Still, these enterprise data management blueprints provided only a partial picture because they only dealt with structured data. Today, up to 80% of enterprise data is unstructured or semi-structured and includes images, email, social media, audio, you name it. And since unstructured data is growing at an extreme rate up to 65% per year, much faster than structured data, these early-stage data management blueprints are no longer sufficient.
Common Data Platform (CDP)
Next-Generation information architecture is required to support the modern data-driven enterprise. These new data platforms ingest any data and use scalable, commodity hardware, and data governance to turn the data growth crisis into a data-driven business opportunity. Big data market revenues are surging as companies retool and evolve their enterprise data management strategies to take advantage.
A Common Data Platform (CDP) collects, organizes and governs all enterprise data in a single, scalable, repository to achieve infrastructure optimization and low cost, bulk data storage. Data is typically stored “as-is” or transformed to meet special requirements, but always remains available for real-time access by downstream applications. These downstream use cases are the next generation of data-driven applications, and they are fueled by data from across every functional area of the enterprise.

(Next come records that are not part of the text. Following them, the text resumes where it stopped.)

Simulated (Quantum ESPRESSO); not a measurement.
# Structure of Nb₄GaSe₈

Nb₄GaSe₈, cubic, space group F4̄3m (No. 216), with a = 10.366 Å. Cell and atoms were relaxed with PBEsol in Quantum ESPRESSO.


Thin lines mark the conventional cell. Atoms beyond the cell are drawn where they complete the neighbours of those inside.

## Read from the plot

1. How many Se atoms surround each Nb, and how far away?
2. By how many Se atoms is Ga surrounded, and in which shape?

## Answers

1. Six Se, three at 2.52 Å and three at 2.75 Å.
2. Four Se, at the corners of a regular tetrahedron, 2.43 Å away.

Modern data platforms require a native cloud technology stack featuring NoSQL databases, containers, microservices, and object stores. Data is everywhere and deployment options require support for public, private, hybrid, or multi-cloud data platform solutions. The prize is a modern data-driven enterprise leveraging real-time, schema-on-read access to all enterprise data. With this new information architecture, data scientists may run more advanced analytics and data visualization, artificial intelligence (AI) and machine learning (ML) applications.
End-To-End Solution
The solution scope for the next generation data platform is end-to-end and includes the complex data fabric connecting disparate data sources with target data stores. Source data is archived as-a-service from production systems based on Information Lifecycle Management controls. ILM grounds data ingestion into a best practice with data governance policies, compliance plans, and data security rules to properly protect the data.
Critical data governance, data security, and compliance policies are managed centrally throughout the entire data life cycle. A centralized metadata repository enables policy-driven controls and retention plans to ensure data is safely integrated, accessed, shared, linked, analyzed, and maintained to the best effect across the organization. The goal is to enable proper and secure access for text searches, forms, reports, queries, visualizations, analytics, and AI/ ML applications.
Big Data Application Framework
The application framework for Common Data Platform includes both IT and functional use cases critical to today’s data-driven enterprise. IT use cases include infrastructure optimization and data ingestion thru enterprise archiving and application retirement.
Data governance capabilities on a cloud data platform are versatile and support a wide variety of business-critical compliance requirements. Governance, risk and compliance policies are enforced by business rules to create a system of controls to satisfy the most demanding compliance requirements. Critical policies such as ILM, GDPR and NIST 800 series are available in out-of-the-box configurations.
Data-driven finance enables next-generation financial apps such as advanced consolidation for order-to-cash and procure-to-pay. Industry application use cases include packaged data fabrics, data governance and data transformation for industry-specific solutions in healthcare, government, and banking.
Enterprise Data Lakes are data repositories with data governance, metadata management, and advanced tools for data analysis. Operational Data Stores (ODS) are enterprise data lakes whose data fabric supports real-time updates. By storing data “as-is” and by updating the data in real-time, data lakes and ODS reduce heavy-lift ETL processes and free users from the canonical, fixed schema design of enterprise data warehouses. NoSQL database architectures support schema-on-read data access enabling data scientists to describe their data better and achieve more powerful data insights.
The rise of data platforms features open-source, native cloud data platform architecture, and a broad portfolio of advanced NoSQL applications. Common Data Platforms perform uniform data collection as-a-service to feed the enterprise archives and data lakes powering the next generation data-driven enterprise.
Thru rich-text search, reports, queries, advanced analytics, AI/ML, and NoSQL applications, the data-driven enterprise helps business leaders manage beyond a single version of the truth and project “what will happen?” Running advanced parallel computing models, CDP supports a wide variety of workloads and leverages commodity infrastructure and object stores to process and store bulk data at the lowest cost.